By A. Stephanie
Though CIMB Group has been one of the Asean Economic Community (AEC)’s strongest proponents in recent years, its Islamic banking arm is still seeing majority of business from Malaysia operations.
As of end December 2014, CIMB Islamic assets in Malaysia stood at US$40 billion (RM146 billion), 80% of its Asean assets of US$50 billion (RM183 billion). The remainder was largely accounted for by its two other core markets in the region, which are Singapore and Indonesia.
AEC integration expected to kick in Dec 31 this year, but CIMB Islamic executive director and CEO Badlisyah Abdul Ghani said clear regulations on Islamic financing will be needed from Singaporean and Indonesian authorities before the industry takes off in both jurisdictions.
Speaking at the sidelines of the World Halal Conference, he said, “I think we are seeing greater flows from the two markets, but our focus is to be credible and significant within the local markets themselves because we feel that the penetration rate for Islamic finance in both Singapore and Indonesia is still very very small.
“In Indonesia, Islamic finance is not particularly new. But Malaysia took 40 years to be where we are today as an industry, and Indonesia is experiencing this is a shorter period. They are now coming to the stage where Malaysia was in 2004, when we saw an exponential growth in this industry.”
The CEO added that Indonesia is approaching this stage, but it will only happen once they put in place regulations such as the tax neutrality framework and clear guidelines on Islamic private debt securities Malaysia introduced in 2004.

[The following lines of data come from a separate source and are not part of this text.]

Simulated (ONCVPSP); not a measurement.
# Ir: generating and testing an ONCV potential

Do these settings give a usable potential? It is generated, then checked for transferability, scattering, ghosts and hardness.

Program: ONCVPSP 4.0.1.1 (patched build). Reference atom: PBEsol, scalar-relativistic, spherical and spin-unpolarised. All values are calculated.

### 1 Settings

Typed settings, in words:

“We need a little bit more in Indonesia and Singapore to see them have that exponential growth we experienced. Indonesia is making move towards that, and have given a much stronger indication in the last year in terms of what exactly they want to put in place moving forward – as is Singapore,” he remarked.
CIMB Group has a presence across the region, but as far as its Islamic business is concerned, the bank’s thrust in all the other Asean markets outside of these three countries is wholesale advisory.
“We would finance Asean-centric investments and activities by our clients, from an Islamic syndication perspective but other than that, we do not have an in-depth local presence that allows us to garner local currency deposits from an Islamic banking perspective,” Badlisyah said.
“Our current focus is to ensure we grow our Indonesian and Singaporean businesses. We have no plans to go beyond our current core market in terms of mergers and acquisitions (M&As) and other activities.
However, he noted that the bank sees the whole world as an opportunistic market – hence its involvement in UK’s debut sovereign sukuk of GBP200 million (RM1.08 billion) and Turkey’s US$1 billion (RM3.66 billion) sovereign sukuk last year.